THE DANGEROUS FICTION OF REALITY TV AUCTIONS

Even if you weren’t one of the 1.8 million Australian’s who watched the finale of The Block last week, you’re probably heard about the perceived underwhelming results achieved by several of the properties.

While the winning team achieved beat their reserve price by an amazing $335,000 when their property went under the hammer, and the runners up sold theirs for $310,000 over the reserve, 2 of the properties only sold for $10,000 over the reserve – which left a lot of people shocked and questioning what went wrong. The thing is though, under normal circumstances this would still be seen as a good result. But by comparison, and because of the artificial situation and the unrealistic expectations The Block creates, it appears as though these 2 properties performed poorly.

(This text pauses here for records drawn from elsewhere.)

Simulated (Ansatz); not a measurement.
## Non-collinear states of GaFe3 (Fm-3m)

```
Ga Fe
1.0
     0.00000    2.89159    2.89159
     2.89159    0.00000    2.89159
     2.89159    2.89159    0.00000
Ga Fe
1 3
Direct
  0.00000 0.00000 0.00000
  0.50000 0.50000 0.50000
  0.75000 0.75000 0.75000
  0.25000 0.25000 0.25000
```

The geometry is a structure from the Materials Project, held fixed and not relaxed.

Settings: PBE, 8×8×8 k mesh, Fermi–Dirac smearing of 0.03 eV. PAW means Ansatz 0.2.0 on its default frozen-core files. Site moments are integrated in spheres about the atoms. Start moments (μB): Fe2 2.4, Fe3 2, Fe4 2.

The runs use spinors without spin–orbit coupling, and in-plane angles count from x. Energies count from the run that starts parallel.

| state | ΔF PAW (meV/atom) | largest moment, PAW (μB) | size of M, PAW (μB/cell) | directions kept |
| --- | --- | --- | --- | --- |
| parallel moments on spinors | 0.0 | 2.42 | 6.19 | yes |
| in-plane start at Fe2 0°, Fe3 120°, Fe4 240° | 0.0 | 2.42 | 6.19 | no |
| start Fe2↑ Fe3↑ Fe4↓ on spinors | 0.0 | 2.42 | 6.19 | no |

These results are an excellent example of the risks involved with attempting to purchase, renovate and sell a property to make a quick profit. The truth is, while you can produce an amazing design, filled with designer furniture and fittings, in the end the market will ultimately decide what the property is worth. This is why market research and analysis is so important to a sales campaign. If you don’t have a good understanding of the market, you can get caught out and be left disappointed. This is especially true when setting a reserve price in auction campaigns.

Real estate isn’t like a game of monopoly, you can’t just name a price and expect people to pay it. You need to arrive at an intelligently set reserve price that takes into account a number of important factors. ACT Auctioneer of the Year Mark Larmer says that: “A good agent should help to educate sellers on the state of the market, the level of interest in your property and what buyers are willing to pay. You should be adjusting your sales expectations and reserve price throughout your campaign based on changes in the market and the feedback you receive.” The reserve price should be the price you are happy to sell at and should give an indication of what the property is worth.

That’s not to say that you can’t get results above and beyond your expectations. There was a record setting auction in Campbell just last weekend that did exactly that, selling for $2.33 million (more than $100,000 over the reserve). For results like this though, you really need to make sure you are auctioning the right property and attracting the right competition. It helps that it was an impressive and well-presented property, but clear and transparent communication with potential buyers and attention to detail at every stage also had a significant impact.

With auctions, it is your agent’s job to talk to a wide range of buyers, present a compelling value proposition for the property and get them excited to bid on the day. Jonathan Charles, the agent in charge of the Campbell sale, also points out that “It’s really important that you work with buyers and make sure they are informed and ready to bid. You need to educate them on the process and let them know exactly what to expect on auction day. We had 8 registered buyers on the day and achieved a great result for both the buyers and the sellers. Both parties were really happy.”

For auctions to be successful you need to have a certain level of competition. When you have enough interested buyers, that’s when competition kicks in and drives the price up. According to Mark Larmer: “Auctions are really just a form of intensive negotiation between a number of interested buyers all at the same time. They let you find out who wants the property for the most amount of money. And if a buyer really loves the property, they are usually happy to pay a little extra to make sure they get it.”